Poland's government has moved closer to controlling schools after a new bill was approved by parliament.

Under the proposed legislation, extracurricular activities run by NGOs in schools will need to be approved by a government-appointed supervisor.

The ruling conservative Law and Justice (PiS) party says the law is necessary to protect children during their education.

But opponents have expressed concern that the legislation could limit the teaching of LGBT+ and reproductive rights.

The so-called Czarnek law -- named after Poland's education minister -- was approved on Thursday by 227 lawmakers in the Sejm, while 214 voted against it.

The law will now move to the upper house of Poland's parliament -- the Senate -- where opposition parties hold a majority.
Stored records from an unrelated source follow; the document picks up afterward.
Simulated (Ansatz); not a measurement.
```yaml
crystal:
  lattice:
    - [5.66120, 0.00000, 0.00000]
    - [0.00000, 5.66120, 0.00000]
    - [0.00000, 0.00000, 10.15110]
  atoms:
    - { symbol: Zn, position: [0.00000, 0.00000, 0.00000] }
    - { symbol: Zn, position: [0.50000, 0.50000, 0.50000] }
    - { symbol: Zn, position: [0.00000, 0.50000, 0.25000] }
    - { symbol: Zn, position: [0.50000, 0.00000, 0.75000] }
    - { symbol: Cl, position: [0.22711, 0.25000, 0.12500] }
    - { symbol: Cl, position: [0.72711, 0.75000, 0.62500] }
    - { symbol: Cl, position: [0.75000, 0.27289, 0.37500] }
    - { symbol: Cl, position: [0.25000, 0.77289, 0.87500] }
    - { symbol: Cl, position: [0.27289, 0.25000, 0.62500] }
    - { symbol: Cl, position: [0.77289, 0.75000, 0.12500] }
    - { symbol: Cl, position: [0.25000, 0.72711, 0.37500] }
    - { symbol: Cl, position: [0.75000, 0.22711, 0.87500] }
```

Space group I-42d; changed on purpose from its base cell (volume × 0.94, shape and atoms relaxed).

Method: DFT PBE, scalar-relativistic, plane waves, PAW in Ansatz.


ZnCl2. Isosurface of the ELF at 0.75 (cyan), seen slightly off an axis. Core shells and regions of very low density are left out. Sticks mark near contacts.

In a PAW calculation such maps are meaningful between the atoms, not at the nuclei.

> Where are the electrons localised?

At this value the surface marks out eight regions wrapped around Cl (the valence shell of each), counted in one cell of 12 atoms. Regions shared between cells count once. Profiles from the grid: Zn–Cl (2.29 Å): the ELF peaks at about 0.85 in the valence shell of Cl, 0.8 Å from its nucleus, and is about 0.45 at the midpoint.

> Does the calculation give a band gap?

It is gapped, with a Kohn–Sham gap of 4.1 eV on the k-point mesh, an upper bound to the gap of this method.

Przemysław Czarnek has said that the government should be able to block any education programme that is a "threat to children's morality".

But opposition MPs have expressed anger that the law was approved by Poland's parliament.

"Instead of rescuing Polish children from depression on the one hand and extreme poverty on the other, Minister Czarnek is engaged in politicising Polish schools," said Polish Left MP Agnieszka Dziemianowicz-Bąk on Twitter.

Since 2015, the PiS has introduced a series of educational reforms based on traditional Christian values.

If the bill is rejected by the Polish Senate, it will return to the Sejm for another vote before it can be signed into law by President Andrzej Duda.